London: Printed fro C. Dilly, In the Poultry, 1794. 1st edition thus, and one of 2 authorized editions this first year of publication. , 75,  pp. Last page the Epilogue. 8vo. Disbound, with leather spine remnants. B2v & B3r with a bit of printer misprinting [no text missing]. A VG copy. Item #32470
Cumberland was a civil servant in the Board of Trade and Plantations as well as a prolific playwright thought to have more than fifty plays to his credit.
This work, one of his more famous, only a "comedy" strictly in the "sentimental" sense common to the time. The play memorable for its main character, Sheva, a wealthy Jewish usurer who, by the end of the convoluted plot, has shown himself to be "the widow's friend, the orphan's father, the poor man's protector, the universal philanthropist." Such a sympathetic depiction of a Jew was rare, if not unprecedented, in the history of the English stage. "The benevolent design of the author appears to have been to rescue an injured and persecuted race of men from the general reproach which has fallen upon them, by exhibiting one of that body as uniting with the peculiarities of his sect eminent virtues." (The Analytical Review).

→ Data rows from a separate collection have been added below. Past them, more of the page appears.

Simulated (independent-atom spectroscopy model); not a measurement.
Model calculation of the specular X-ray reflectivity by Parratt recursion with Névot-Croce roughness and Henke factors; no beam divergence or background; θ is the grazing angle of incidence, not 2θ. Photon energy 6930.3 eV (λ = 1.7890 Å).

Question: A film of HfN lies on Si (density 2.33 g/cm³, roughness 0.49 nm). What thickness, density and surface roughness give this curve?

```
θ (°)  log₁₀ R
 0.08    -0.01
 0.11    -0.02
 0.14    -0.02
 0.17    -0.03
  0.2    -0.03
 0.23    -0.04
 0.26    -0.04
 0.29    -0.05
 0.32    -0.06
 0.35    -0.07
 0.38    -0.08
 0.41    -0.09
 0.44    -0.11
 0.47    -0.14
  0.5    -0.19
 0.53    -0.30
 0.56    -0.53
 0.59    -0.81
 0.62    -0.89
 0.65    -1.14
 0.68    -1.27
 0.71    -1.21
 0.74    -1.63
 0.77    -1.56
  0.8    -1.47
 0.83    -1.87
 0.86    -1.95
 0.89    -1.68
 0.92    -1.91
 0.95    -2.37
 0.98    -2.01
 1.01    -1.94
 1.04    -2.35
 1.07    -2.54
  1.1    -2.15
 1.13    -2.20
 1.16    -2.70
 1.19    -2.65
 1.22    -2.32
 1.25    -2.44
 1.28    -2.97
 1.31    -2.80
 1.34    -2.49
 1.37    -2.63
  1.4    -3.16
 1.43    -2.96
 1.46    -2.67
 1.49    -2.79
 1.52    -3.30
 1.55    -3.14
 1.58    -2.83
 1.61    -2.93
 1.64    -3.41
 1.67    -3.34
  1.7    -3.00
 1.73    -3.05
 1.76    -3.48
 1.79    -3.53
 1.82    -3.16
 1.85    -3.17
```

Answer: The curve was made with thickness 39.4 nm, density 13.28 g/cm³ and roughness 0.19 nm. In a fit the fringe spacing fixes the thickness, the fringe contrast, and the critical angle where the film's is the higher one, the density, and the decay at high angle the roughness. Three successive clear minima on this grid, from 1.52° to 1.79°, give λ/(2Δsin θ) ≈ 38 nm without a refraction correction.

Perhaps even more surprising was the work's success with audiences and critics alike; it re-established Cumberland's career after many years of flops. The play was hugely popular throughout Great Britain and America, and was performed to acclaim in Germany and Paris. However, slightly tarnishing Cumberland's humanitarianism was his subsequent bitterness over the lack of "gratitude" (read: emoluments) rendered him by the Jewish community for his efforts on their behalf. "They gave me nothing;" he is reported to have said, "and to tell you the truth I am glad of it; for if they had, in all probability, I should have been indicted for receiving stolen goods."
Notoriously self-important and thin-skinned, Cumberland was, in 1779, immortalized by Sheridan as the character Sir Fretful Plagiary in The Critic.